There is a notable discrepancy between English and Kurdish token counts. Owing to its agglutinative, synthetic morphology, Kurdish often uses fewer tokens than English: while English frequently relies on separate words to express a concept, Kurdish fuses multiple grammatical elements into a single token to convey the same meaning Hassanpour (1992). Consequently, English typically has more tokens than Kurdish within the same aligned parallel data. For example, the word \tipaencoding["ha\textbeltlmängIRtun], meaning “We have taken them,” corresponds to four tokens in English. We observe the same pattern in existing resources, including the Central Kurdish portions of FLORES Goyal et al. (2022) and FLEURS Conneau et al. (2023).

3.5. Human data quality evaluation

To ensure dataset quality, we conducted a multi-level human evaluation by sampling 1,000 pairs from the full corpus. The procedure was as follows:

•

Audio alignment: Listening to the 1,000 samples, we found that 922 (92.2%) were correctly aligned. In 53 (5.3%) samples, a few milliseconds at the beginning or end were missing or taken from adjacent segments—an offset negligible relative to the utterance length. In 16 (1.6%) samples, the shift was more substantial (more than one word). We also identified 7 (0.7%) misaligned samples and 2 (0.2%) samples in which the audio was not English. Revisiting the source TED talks indicated these were occasional issues and that most other segments from the same talk were correctly aligned. In Section 3.6, we propose an ASR-based method to detect and filter misaligned samples.
•

Text alignment: We reviewed manually the selected samples for alignment between the English and Kurdish transcriptions. In all cases, text alignment was correct, as we had access to manually annotated and validated Kurdish translations.
•
Translation quality: A subset of 500 pairs was assessed by three professional translators on four criteria:
- –
  
  Accuracy: Preservation of meaning and key lexical choices.
- –
  
  Fluency: Grammaticality and naturalness.
- –
  
  Adaptation: Cultural appropriateness, including localization of idioms and metaphors.
- –
  
  Orthography: Conformity to Kurdish orthographic conventions.
For each criterion, evaluators assigned discrete scores from 0 to 5 (0 = completely wrong; 1 = very low; 2 = low; 3 = average; 4 = good; 5 = very good). Table 3 reports average scores per evaluator. Although there is a divergence of opinion among the three evaluators, the average rating scores for all metrics are above 4 out of 5.

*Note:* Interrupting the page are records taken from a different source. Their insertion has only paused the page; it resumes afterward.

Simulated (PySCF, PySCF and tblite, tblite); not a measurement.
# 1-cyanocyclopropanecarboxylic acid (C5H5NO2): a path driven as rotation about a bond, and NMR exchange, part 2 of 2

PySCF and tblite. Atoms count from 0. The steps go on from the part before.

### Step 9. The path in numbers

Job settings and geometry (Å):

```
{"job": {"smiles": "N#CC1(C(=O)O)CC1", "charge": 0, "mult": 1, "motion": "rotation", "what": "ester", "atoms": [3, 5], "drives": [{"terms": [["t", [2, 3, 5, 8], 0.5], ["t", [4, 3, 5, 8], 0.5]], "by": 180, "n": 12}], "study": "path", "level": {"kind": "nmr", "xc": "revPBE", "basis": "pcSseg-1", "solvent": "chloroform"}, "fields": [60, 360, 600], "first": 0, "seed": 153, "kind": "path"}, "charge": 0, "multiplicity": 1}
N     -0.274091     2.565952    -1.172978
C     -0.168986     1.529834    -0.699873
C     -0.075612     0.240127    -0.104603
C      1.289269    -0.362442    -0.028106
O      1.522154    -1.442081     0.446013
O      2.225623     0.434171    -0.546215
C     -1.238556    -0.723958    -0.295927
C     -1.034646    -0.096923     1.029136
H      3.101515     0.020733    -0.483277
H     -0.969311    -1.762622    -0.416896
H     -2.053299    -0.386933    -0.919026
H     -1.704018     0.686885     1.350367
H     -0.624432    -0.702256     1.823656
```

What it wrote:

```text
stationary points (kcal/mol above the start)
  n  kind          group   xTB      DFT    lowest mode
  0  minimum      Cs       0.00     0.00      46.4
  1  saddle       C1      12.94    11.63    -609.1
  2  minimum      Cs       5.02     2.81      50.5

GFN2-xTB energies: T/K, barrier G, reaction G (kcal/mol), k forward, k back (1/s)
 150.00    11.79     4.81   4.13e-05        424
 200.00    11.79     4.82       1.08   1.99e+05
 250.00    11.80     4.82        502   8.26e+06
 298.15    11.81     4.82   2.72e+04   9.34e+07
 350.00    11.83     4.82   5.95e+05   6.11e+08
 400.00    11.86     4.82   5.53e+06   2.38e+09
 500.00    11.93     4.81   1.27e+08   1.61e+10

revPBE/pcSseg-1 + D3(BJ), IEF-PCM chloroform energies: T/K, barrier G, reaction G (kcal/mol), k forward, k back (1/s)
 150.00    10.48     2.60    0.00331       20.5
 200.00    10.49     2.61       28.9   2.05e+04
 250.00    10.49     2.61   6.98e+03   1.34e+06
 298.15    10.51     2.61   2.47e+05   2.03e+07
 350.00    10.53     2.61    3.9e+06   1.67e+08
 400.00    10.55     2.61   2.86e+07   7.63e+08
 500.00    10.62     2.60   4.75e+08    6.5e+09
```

Evaluator	Accuracy	Fluency	Adaptation	Orthog.
Evaluator 1	4.68	4.59	4.63	4.73
Evaluator 2	4.30	4.22	4.16	4.41
Evaluator 3	3.83	3.80	3.76	4.03
Average	4.27	4.20	4.18	4.30

Table 3: Translation quality evaluation by professional translators.

3.6. Audio misalignment detection using an ASR model

As noted in Section 3.5, a subset of audio segments is misaligned. We detect such cases by decoding all audio with a robust pretrained ASR system—specifically, the Seamless v2 Large model Barrault et al. (2023)—and comparing the ASR hypothesis (H) to the reference transcript (R). We compute the normalized Levenshtein distance:

D(R,H)=\frac{Lev(R,H)}{L(R+H)},

(1)

where $Lev(R,H)$ is the Levenshtein distance Jurafsky and Martin (2009) between $R$ and $H$ , and $L(R+H)$ is the length of the concatenation of $R$ and $H$ . We mark a sample as misaligned if $D>0.3$ , a threshold determined empirically. Applying this filter removes approximately 4,000 samples. We categorize alignment errors as: (i) small or large boundary shifts at the beginning or end of the utterance, (ii) incorrect alignments, and (iii) non-English audio. Table 4 shows the distribution of these error types. Using the proposed approach, we filtered out all incorrect and non-English samples. In addition, we reduced the number of shifted samples to a high degree.

	Samples	Correct	S-shift	L-shift	Incorrect	Non-EN
Before filtering	1,000	925	53	16	7	2
ASR filtering	1,000	966	30	4	0	0

Table 4: Audio misalignment detection. S-shift = small shift; L-shift = large shift; Incorrect = audio and transcription not aligned; Non-EN = audio not in English.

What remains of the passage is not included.